Agroforestry, where on-farm trees are managed with crops and/or animal production
systems, is a cost-effective and "climate-smart" way to intensify and diversify
agriculture. Innovative farmers have also developed water harvesting techniques and
other improved practices that restore the productivity of degraded lands and
contribute to landscape level re-greening.
5. FMNR (Farmer Managed Natural Regeneration
The protection and management
by pruning of naturally-regenerating trees and shrubs, from roots and seeds that are
already present in the soil has proven to be exceedingly effective as a very low-cost
way to restore degraded land. FMNR refers specifically to the natural regeneration
and management (pruning) of trees.
This can be used effectively in farmland (Farmer Managed Natural Regeneration or
FMNR), rangeland, wasteland and degraded forests. Taking advantage of the large
root system of previously established trees, growth is very fast and mortality
extremely low. Emphasis is on the management by the landowner or community.

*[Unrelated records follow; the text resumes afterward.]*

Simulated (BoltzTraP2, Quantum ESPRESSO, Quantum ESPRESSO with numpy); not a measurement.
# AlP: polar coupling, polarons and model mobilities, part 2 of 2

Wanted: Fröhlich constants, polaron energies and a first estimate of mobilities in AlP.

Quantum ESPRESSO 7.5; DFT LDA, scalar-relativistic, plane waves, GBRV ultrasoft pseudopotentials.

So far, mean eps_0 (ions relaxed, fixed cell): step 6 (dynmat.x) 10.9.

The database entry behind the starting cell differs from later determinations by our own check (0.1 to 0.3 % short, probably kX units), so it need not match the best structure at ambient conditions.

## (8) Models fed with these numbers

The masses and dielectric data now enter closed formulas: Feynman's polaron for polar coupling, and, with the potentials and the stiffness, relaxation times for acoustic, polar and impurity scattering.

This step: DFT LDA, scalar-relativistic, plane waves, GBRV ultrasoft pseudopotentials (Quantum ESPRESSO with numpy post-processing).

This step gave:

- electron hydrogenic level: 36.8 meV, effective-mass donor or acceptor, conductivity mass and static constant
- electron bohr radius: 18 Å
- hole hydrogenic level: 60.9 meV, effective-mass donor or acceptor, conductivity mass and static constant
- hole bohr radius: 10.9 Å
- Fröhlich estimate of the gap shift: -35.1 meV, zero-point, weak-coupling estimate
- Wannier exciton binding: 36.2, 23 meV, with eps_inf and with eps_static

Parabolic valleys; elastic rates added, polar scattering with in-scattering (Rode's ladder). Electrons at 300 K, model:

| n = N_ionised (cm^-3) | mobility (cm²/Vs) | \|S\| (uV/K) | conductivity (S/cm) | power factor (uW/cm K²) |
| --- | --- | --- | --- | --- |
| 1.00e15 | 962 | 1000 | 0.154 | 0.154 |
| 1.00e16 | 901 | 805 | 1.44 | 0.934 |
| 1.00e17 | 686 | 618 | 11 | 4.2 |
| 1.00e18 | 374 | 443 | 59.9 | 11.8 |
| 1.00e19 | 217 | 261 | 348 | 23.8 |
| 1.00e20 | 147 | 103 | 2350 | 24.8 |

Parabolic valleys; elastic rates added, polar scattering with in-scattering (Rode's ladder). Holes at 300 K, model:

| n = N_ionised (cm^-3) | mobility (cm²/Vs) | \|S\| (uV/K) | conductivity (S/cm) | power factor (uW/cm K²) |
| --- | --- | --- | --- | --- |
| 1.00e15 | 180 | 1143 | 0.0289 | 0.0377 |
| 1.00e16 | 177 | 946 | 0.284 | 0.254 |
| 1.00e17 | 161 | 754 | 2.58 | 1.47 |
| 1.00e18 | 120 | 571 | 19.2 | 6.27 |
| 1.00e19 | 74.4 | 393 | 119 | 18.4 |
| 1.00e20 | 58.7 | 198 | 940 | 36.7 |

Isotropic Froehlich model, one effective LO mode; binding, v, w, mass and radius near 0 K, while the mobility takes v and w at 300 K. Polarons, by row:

Benefits include restoration of trees, soil health and fertility, water infiltration and
retention in the soil. The survival rate of regenerating flora is far higher than that of
planted seedlings, and they generally require less maintenance and fewer (often
zero) inputs.
6. Natural Resource-Based Value Chain Development Integrated With Improved Access To Finance
Household adoption of Re-Greening practices are incentivized
through local ecosystem-based value chain development which will in turn increase
income and economic benefits to small-scale farmers. The Programme will focus on
sustainability, reliability and productivity of farming systems at the household level,
while building the capacity and function of CBO's, farmers’ associations and groups
to ensure improved coordination and more efficient market access. This will include
bulking of produce, improved quality control, handling and storage, and reduced
transaction costs. Opportunities for investments and profitable small-scale value
chains in this Programme exist in the inclusion of timber or fuel wood trees, either
intercropped in cropping systems, or through farm woodlots with sequential
agroforestry; fruit and nut trees such as cashew, shea, mango, moringa and baobab;
resins such as gum Arabica; and sylvo-pastoralism, which combine trees and
livestock. Whilst promoting tree-based value chains, the trees and resultant carbon
sequestration will be treated as a future income source through, where feasible,
engagement with carbon markets.
7. Soil and Water Conservation:
Soil loss is one of the major threats to agricultural
development in several of the included Counties. Loss of soil from farmlands has
resulted in declining crop yields and hinders overall economic development. Where
fertile topsoil is lost, it disproportionality reduces soil nutrients and carrying capacity,
requiring (where possible) increased expenditure on fertilizers, which reduces
financial viability and negatively impacts the ecosystem. It also leads to a reduction
in the cultivable soil depth. Besides the negative impact on agriculture, soil loss also
affects surface water resources through reduced water quality and quantity,
increased floods, and siltation of rivers. In some highly degraded areas, Re Greening
practices alone are not enough to restore land and meet the multiple needs of the
farmers and ecosystems, so complimentary approaches have been integrated into
the Programme. Re Greening practices will be supported through low cost on-farm
soil and water conservation practices, including increasing soil organic matter,
improving water retention capacity and applying water harvesting techniques. These
soil and water conservation approaches will serve to capture rainfall that would
otherwise run off the fields causing erosion, and increase soil water availability and
fertility, thereby also increasing crop yields. The combination of these activities with
EGP and eco-disaster risk reduction will serve to reduce risk, enhance biodiversity
and increase the diversity of available food products at the household level.